Regularity of a language

Question

$$ L = \{w \mid w \text{ does not contain } 000\} $$
$$ L_2 = \{w \mid xwy \in L \text{ for some } x,y \in (0+1)^*\} $$
Is $L_2$ regular? I am thinking regular language is closed under concatenation, but it seems that this language should be irregular. And I have no idea how to prove this, how do I apply pumping lemma or is there a counter example?

Answer 1

$L_2$ is regular, because $L_2 = L_1$ (and $L_1$ is regular).

($L_2 \subseteq L_1$) If $w\in L_2$, then there are $x,y$ such that $xwy\in L_1$, so $xwy$ does not contain $000$. But then $w$ can't contain $000$, so $w\in L_1$.

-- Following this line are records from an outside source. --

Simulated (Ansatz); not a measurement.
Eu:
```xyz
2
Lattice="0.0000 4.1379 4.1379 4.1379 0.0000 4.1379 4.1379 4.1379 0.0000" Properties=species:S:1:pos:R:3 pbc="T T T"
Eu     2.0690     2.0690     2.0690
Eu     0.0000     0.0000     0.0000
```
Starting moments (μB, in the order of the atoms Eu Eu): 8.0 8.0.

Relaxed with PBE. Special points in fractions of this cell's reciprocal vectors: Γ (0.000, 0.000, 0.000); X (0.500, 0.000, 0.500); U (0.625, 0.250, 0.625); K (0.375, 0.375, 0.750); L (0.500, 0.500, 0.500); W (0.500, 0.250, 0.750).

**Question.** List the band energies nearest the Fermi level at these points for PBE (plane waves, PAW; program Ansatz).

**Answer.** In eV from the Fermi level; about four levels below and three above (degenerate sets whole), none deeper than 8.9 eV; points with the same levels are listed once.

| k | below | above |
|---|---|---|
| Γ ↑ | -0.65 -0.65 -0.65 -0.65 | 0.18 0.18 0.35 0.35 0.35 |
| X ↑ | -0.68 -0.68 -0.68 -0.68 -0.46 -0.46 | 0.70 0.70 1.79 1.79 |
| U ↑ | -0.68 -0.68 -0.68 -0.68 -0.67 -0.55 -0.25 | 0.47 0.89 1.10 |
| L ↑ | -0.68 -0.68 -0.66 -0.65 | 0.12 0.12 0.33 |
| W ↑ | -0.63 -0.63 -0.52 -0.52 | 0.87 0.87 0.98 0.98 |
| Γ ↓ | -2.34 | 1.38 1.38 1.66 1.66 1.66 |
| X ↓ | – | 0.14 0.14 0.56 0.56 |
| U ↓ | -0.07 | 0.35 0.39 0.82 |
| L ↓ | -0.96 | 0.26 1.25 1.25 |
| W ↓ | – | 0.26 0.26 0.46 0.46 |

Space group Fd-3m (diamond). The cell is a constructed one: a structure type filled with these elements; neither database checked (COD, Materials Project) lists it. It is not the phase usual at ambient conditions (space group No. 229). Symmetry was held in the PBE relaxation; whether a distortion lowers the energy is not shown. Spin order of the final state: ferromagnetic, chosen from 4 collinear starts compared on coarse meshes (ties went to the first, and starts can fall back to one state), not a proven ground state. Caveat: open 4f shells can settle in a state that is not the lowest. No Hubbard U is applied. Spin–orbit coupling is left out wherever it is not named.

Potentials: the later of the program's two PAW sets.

($L_1 \subseteq L_2$) If $w\in L_1$, then does not contain $000$, so if $x=y=\varepsilon$, then $xwy = w \in L_1$, thus $w\in L_2$.

Answer 2

Actually, you have $L = L_2$.

Let $w\in L$. Then $w\in L_2$, as $\varepsilon w \varepsilon \in L$.

Let $w\in L_2$. Then, let $x$ and $y$ be such that $xwy\in L$, i.e. $xwy$ does not contain $000$. But if $w$ contained $000$, then $xwy$ would too. Thus $w\in L$.